Floating Point Numbers (The GNU C Library)

20.3 Floating Point Numbers

Most computer hardware has support for two different kinds of numbers: integers (…-3, -2, -1, 0, 1, 2, 3…) and floating-point numbers. Floating-point numbers have three parts: the mantissa, the exponent, and the sign bit. The real number represented by a floating-point value is given by (s ? -1 : 1) · 2^e · M where s is the sign bit, e the exponent, and M the mantissa. See Floating Point Representation Concepts, for details. (It is possible to have a different base for the exponent, but all modern hardware uses 2.)

Floating-point numbers can represent a finite subset of the real numbers. While this subset is large enough for most purposes, it is important to remember that the only reals that can be represented exactly are rational numbers that have a terminating binary expansion shorter than the width of the mantissa. Even simple fractions such as 1/5 can only be approximated by floating point.

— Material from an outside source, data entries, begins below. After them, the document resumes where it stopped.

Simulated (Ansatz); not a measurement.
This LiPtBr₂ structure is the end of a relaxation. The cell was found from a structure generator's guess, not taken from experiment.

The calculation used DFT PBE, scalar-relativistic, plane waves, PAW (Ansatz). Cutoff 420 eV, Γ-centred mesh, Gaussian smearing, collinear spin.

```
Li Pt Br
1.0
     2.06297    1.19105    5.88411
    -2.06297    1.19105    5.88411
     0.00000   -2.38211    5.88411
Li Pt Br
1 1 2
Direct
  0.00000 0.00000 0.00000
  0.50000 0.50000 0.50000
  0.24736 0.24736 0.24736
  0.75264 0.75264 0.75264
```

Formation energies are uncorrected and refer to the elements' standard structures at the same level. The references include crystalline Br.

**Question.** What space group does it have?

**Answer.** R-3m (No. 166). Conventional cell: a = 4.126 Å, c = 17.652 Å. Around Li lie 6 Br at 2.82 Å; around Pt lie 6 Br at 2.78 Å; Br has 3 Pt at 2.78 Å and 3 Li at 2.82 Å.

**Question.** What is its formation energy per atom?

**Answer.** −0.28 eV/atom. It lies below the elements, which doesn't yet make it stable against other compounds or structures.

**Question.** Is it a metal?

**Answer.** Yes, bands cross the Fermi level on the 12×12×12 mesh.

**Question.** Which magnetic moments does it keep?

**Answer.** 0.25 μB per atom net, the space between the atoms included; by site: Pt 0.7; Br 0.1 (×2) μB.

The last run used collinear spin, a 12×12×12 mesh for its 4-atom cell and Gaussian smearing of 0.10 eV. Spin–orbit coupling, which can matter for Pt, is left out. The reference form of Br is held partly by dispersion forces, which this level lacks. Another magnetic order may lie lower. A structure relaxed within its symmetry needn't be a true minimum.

Mathematical operations and functions frequently need to produce values that are not representable. Often these values can be approximated closely enough for practical purposes, but sometimes they can’t. Historically there was no way to tell when the results of a calculation were inaccurate. Modern computers implement the IEEE 754 standard for numerical computations, which defines a framework for indicating to the program when the results of calculation are not trustworthy. This framework consists of a set of exceptions that indicate why a result could not be represented, and the special values infinity and not a number (NaN).